World Athletics is deeply saddened to hear that Estonia’s Juri Tamm, a double Olympic bronze medallist and former world record-holder in the hammer, died on Wednesday (22) at the age of 64.
Tamm was one of the world’s best hammer throwers of the 1980s. Along with his two Olympic bronze medals, he also earned world silver in 1987, briefly held the world record in 1980, and racked up 118 throws beyond 80 metres, spread across 45 competitions in a 12-year span.
Born in Parnu in 1957, back when Estonia formed part of the Soviet Union, Tamm took up athletics in 1972 and soon naturally gravitated towards hammer throwing. Within a few years he had progressed to become one of the country’s top U20 athletes in the discipline, and by the late 1970s he was already among the top 20 in the world.
Tamm’s first big breakthrough came in 1980 at the National Spring Games in Leselidse, where he went up against the likes of Olympic champion Yuriy Sedykh, former world record-holder Boris Zaichuk and Sergey Litvinov.
Sedykh took an early lead with 78.30m, but Tamm bettered it later on in the first round with 78.82m. Sedykh then went out to 79.60m with his second throw, but Tamm once again responded with a superior 79.70m.
This continued into the third round with Sedykh throwing a world record of 80.38m. Not to be outdone, Tamm hit back with 80.46m, another world record distance. That remained the best mark of the day until round five when Sedykh threw 80.64m, a distance which eventually proved sufficient to win. The world record had been broken three times in one competition with Sedykh and Tamm producing two of the shortest-lived world records in athletics history.
Later that year, Tamm claimed Olympic bronze behind Soviet teammates Sedykh and Litvinov.
A few years later, Tamm earned his first major international title, winning gold at the 1983 World University Games in Edmonton.

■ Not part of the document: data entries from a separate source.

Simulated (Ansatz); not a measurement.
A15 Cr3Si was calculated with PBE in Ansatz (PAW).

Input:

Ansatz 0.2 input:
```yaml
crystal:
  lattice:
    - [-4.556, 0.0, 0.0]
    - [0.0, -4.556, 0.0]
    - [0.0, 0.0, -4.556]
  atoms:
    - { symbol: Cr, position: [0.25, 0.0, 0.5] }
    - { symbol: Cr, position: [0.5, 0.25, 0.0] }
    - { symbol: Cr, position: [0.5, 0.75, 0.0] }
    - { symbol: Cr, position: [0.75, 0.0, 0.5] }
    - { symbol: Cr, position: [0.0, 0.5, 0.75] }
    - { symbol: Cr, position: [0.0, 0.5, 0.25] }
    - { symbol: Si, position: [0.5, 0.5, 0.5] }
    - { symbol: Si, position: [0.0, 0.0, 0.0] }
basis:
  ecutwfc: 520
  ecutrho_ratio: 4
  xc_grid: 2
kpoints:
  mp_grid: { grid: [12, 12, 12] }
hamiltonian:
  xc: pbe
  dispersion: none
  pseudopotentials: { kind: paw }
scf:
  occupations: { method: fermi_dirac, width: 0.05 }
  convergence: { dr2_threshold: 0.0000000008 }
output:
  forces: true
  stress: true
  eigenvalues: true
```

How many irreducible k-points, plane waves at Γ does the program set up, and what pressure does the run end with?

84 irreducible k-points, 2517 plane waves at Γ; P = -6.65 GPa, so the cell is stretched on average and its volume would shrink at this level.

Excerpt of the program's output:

Tamm produced his lifetime best of 84.40m in 1984 and would have been one of the medal favourites at the Los Angeles Olympics had it not been for the Soviet boycott.
The 1985 season was one of the best of Tamm’s career. He won all but one of his competitions, threw beyond 80 metres in 12 of his 13 outings, posted a world-leading mark of 84.08m, and notched up victories at the World Cup in Canberra and the European Cup in Moscow.
Tamm earned world silver in 1987 and a second Olympic bronze in 1988. By the time of the 1992 Olympics, Tamm represented the restored independent Estonia. Aged 35 at the time, and having set a season’s best of 81.86m earlier in the year, Tamm finished fifth with 77.52m.
He went on to compete at the 1994 European Championships, 1995 World Championships and 1996 Olympics, in what was his fourth Games.
Following his retirement in 1996, Tamm moved into politics. He was a Member of Parliament for the Social Democratic Party in Estonia between 1999 and 2010 and served as Vice President of the Estonian Olympic Committee between 2001 and 2008.
Sedykh, Tamm’s long-time teammate and rival, died earlier this month.